More and more businesses are going “carbon neutral” or committing to emissions reduction targets. KWM’s Climate Disclosure Trends of the ASX50 report shows 86% of Australia’s largest 50 listed companies made a net zero or carbon neutral pledge in 2021. And, to the extent businesses are not yet seeking to address their environmental impact in this way, they often face pressure from shareholders to take environmental action. Once they have gone “green” businesses understandably want to tell customers and shareholders. However, as more and more corporates espouse their environmental credentials, there has been a commensurate increase in interest and scrutiny from regulators and strategic litigants, including activist shareholders.
This is now a key area of regulator interest. The Australian Competition and Consumer Commission (ACCC) has announced “consumer and fair-trading issues in relation to environmental claims and sustainability” as a compliance and enforcement priority for 2022. A key focus under this priority will be “green” claims and “greenwashing”.
Green claims are representations about environmental practices or the environmental attributes of products or services, including claims about carbon neutrality, renewable energy, and clean energy. Where a company makes false or misleading green claims, this is known as “greenwashing”. Just like any other false or misleading representation made by a business, greenwashing will breach the Australian Consumer Law (ACL) prohibitions on misleading or deceptive conduct and false or misleading representations.
This article explores the regulatory and legal risks associated with making green claims, and provides some practical, golden rules to help make sure your “green claims” stay out of the “red zone”.
What can we expect from the ACCC?
While the ACCC published a ‘Green Marketing’ guide in 2011, 2022 is the first time it is making environmental and sustainability claims - and greenwashing in particular - a compliance and enforcement priority. This means businesses should assume that any “green” claims they make will be more highly scrutinised by the ACCC than ever before. In announcing this priority, the ACCC also made clear that:
- it considers that greenwashing can also distort demand and supply-side incentives and generate unfair competition and outcomes for businesses (in addition to consumer harm);
- it will be closely scrutinising carbon neutral claims made in the manufacturing and energy sectors; and
- it will closely engage with other regulators, in particular ASIC and the Clean Energy Regulator, who are also separately targeting greenwashing.

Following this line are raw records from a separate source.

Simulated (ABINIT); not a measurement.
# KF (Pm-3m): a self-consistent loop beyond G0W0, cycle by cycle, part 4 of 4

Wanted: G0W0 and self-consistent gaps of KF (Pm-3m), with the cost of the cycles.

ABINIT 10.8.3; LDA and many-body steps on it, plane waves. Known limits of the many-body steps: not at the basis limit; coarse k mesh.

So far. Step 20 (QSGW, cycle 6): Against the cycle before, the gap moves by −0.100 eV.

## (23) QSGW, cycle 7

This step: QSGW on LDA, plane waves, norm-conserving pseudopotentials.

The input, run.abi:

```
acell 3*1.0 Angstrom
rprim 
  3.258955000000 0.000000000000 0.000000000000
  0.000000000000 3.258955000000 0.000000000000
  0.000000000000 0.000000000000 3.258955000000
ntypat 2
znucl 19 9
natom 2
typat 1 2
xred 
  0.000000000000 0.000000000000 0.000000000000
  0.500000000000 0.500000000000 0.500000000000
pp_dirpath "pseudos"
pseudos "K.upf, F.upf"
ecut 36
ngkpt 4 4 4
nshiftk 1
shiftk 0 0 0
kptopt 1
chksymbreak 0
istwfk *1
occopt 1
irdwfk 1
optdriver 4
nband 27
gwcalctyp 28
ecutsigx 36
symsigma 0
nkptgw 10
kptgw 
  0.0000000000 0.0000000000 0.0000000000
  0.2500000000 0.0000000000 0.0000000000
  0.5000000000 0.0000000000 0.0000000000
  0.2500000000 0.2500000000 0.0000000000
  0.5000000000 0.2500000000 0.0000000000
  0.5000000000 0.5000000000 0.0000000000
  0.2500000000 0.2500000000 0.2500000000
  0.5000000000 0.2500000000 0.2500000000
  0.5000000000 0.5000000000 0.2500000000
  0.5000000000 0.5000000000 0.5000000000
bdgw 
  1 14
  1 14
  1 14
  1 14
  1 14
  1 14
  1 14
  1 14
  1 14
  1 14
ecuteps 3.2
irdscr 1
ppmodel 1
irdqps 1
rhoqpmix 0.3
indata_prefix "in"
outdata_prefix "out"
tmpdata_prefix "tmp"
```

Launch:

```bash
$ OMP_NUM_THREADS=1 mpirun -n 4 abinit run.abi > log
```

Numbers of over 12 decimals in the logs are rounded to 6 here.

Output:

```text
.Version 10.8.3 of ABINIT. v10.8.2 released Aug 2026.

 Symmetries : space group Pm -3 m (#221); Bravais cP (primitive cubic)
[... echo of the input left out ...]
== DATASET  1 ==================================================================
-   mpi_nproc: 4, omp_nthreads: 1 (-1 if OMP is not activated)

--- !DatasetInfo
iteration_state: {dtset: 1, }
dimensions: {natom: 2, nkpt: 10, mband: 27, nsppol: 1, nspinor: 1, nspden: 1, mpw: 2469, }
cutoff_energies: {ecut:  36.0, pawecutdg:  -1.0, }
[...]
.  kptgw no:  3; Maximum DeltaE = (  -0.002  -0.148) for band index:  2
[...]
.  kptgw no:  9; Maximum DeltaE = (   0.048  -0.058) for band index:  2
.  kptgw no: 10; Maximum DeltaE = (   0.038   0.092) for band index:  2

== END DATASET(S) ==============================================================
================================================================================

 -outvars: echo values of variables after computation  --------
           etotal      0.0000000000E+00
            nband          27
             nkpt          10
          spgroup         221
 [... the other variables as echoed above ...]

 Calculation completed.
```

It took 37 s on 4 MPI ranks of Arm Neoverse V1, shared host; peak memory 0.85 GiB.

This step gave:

In particular, businesses in the energy sector should be keeping this risk front of mind when communicating their environmental credentials, given the above and also because the ACCC has made “competition and consumer issues arising from the pricing and selling of essential services, with a focus on energy and telecommunications” a priority for 2022.
Key legal risks
Misleading and deceptive conduct
There is no specific consumer-protection legislation in Australia that specifically regulates greenwashing. Instead, the general consumer protections in the ACL equally apply to “green” and environmental claims. Key risks to manage include misleading and deceptive conduct and false representations, which carry significant pecuniary penalties and the risk of injunctions, corrective advertising orders and court-enforceable undertakings.
There are also equivalent misleading and deceptive conduct prohibitions to be mindful of in the Corporations Act 2001 (Cth) (Corporations Act) and Australian Securities and Investments Commission Act 2001 (Cth).
Carbon neutral and net zero claims in the “hot seat”
Popular green claims in recent years include claims of carbon neutrality, emissions reductions and net zero emissions targets. These types of claims are being increasingly made by the private sector as they’ve become more proactive in tackling climate change.
A critical starting point for any business seeking to make such a claim is to ensure that there is evidence to substantiate they are accurate. For carbon neutral claims, this will often involve obtaining carbon neutral certification from organisations like Climate Active, who awards its certification to organisations that have reached a state of carbon neutrality (either in respect of their operations or products/services). However, carbon neutral claims still carry inherent complexity and risk and have recently been the subject of shareholder activism. Importantly, obtaining certification does not provide a business with complete carte blanche to use the words “carbon neutral” in all circumstances. Businesses always need to keep in mind the scope of their carbon neutrality and avoid implicitly or explicitly exaggerating that scope.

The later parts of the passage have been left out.